Paul garnered applause from more youthful members of the audience. But boos were heard as well. Many establishment GOP activists appear to have become wedded to a big-government foreign policy.
When Politico polled activists and analysts about why the GOP mainstream was hostile to Paul, James Carafano of the Heritage Foundation complained that “The deliberate self-weakening of America is an invitation to disaster.” Carafano argued that Paul failed to fulfill the constitutional obligation to “provide for the common defense” and that the latter’s vision would not keep America “safe, free, and prosperous.”
Yet Washington’s policy of promiscuous intervention is not providing for America’s “common defense.” Rather, the U.S. is protecting virtually every other nation. That’s one reason why the Pentagon was incapable of defending Americans when the U.S. was attacked on 9/11,
Indeed, the “Defense Department” has become anything but. Most of America’s forces do nothing to secure the U.S. They instead are employed to remake failed societies, impose Washington’s meddlesome dictates, and subsidize populous and prosperous allies.

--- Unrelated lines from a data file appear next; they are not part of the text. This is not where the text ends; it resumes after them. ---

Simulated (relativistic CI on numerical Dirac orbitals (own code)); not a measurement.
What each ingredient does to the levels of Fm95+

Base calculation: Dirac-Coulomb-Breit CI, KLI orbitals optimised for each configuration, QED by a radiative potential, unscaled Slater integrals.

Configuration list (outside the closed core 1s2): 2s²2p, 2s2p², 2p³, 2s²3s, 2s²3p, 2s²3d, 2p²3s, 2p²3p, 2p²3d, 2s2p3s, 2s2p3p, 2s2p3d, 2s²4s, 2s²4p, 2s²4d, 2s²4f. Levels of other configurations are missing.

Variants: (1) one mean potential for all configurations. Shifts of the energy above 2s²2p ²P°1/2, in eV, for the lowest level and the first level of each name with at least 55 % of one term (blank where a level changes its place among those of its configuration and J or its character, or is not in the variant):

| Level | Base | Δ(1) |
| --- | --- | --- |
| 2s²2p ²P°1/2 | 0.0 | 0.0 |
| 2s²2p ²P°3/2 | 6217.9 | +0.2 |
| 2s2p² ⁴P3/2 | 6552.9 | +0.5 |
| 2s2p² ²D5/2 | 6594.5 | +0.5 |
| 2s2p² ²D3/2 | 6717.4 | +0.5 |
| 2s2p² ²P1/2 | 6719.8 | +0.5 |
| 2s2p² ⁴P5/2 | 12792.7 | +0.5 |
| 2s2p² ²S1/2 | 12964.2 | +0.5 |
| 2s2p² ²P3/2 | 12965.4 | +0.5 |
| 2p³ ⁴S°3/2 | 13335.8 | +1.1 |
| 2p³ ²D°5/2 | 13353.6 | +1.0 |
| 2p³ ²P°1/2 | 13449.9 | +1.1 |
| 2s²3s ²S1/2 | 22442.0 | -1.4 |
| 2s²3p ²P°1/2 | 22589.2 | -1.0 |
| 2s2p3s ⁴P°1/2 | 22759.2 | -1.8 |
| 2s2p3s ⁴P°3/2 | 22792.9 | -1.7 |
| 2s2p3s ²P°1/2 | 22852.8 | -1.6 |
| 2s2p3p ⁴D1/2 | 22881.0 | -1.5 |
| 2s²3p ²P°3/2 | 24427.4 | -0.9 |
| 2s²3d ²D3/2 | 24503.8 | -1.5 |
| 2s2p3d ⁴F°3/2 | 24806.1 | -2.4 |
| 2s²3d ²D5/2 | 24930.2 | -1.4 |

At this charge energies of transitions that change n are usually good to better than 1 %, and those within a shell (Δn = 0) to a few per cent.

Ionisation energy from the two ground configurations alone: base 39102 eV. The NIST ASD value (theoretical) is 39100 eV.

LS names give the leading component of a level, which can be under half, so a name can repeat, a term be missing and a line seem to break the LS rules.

Do the Europeans want someone to stop a civil war in Yugoslavia? They leave it to Americans. Do the Georgians want someone to protect them after they start a war with Russia? Tbilisi begs Washington.
Do the South Koreans hope to subsidize North Korea while someone else guarantees their security? The South Korean “Blue House” calls the American “White House.” Do the Japanese want to concentrate on economic development while leaving the protection of regional security to another country? They turn to the U.S. Do the Israelis want someone else to disarm Iran? They call on Washington.
And in every case the Republican elite willingly answers “yes,” spending Americans’ money to provide for most every other nations’ defense.
The Europeans might have a larger collective GDP and population. The South Koreans might enjoy a GDP 40 times that of the North. Japan might have the world’s second largest economy. Israel might be a regional superpower with up to 200 nuclear weapons.
Yet in GOP eyes all are helpless American dependents, to be defended by Washington at all cost — and apparently forever.
This policy has made America weaker. We are less “safe, free, and prosperous” as a result.
America’s safety is compromised because we are more often at war and at risk of war. Indeed, intervening promiscuously and setting tripwires around the world has kept the U.S. involved in conflict almost constantly after the Cold War.
Iraq is the most obvious disaster. More than 4,000 dead and tens of thousands maimed or injured Americans. Total cost likely to hit $2 trillion. The U.S. military overstretched. Iran’s strategic position greatly strengthened.
In fact, many Republican legislators apparently have come to recognize reality in Iraq. When asked how many GOP congressmen believed that the Iraq war had been a mistake, a panel of three Republican members at a recent Cato Institute conference agreed: “almost all of us.”
But it could be far worse. It appears that top Bush administration officials debated launching air strikes against Russian forces during Moscow’s conflict with Georgia.
Ponder the thought: After the U.S. made it through the Cold War without getting into a shooting match with the Soviet Union, Washington officials considered attacking that nuclear-armed power to defend a country which: by most accounts other than its own started the fighting; was not party to any military alliance or treaty with America; and was irrelevant to U.S. security. Had the administration initiated military action, the unsuspecting American people could have found themselves in a nuclear confrontation and even war in August 2008.
Such are the risks to Americans’ safety when their government plays globocop.
The national security state also has made Americans less free. A century ago social critic Randolph Bourne observed: “War is the health of the state.”
The U.S. was created as a constitutional republic, with a limited national government bounded by law. Yet the last Republican administration claimed that the president could unilaterally, subject to review neither by Congress nor the courts, order the arrest and indefinite detention of American citizens in America. In effect, the president asserted that he was an elected monarch or dictator, presumed infallible and beyond reproach. The defining characteristic of the so-called Patriot Act and other such enactments was not the expansion of federal power, but the refusal to hold accountable those who exercised the new power.
Finally, Americans are less prosperous. While U.S. citizens pay to defend dozens of nations around the world, those countries invest in business enterprises, economic research and development, and generous welfare states. Trade competitors cheerfully accept U.S. military troops while excluding commercial products.
The defense budget is the price of our nation’s foreign policy, and the price is high. The U.S. is spending more than $700 billion annually on the military. In real terms that is more than at any point during the Cold War, Korean War, or Vietnam War. Today America accounts for roughly half of the globe’s military outlays.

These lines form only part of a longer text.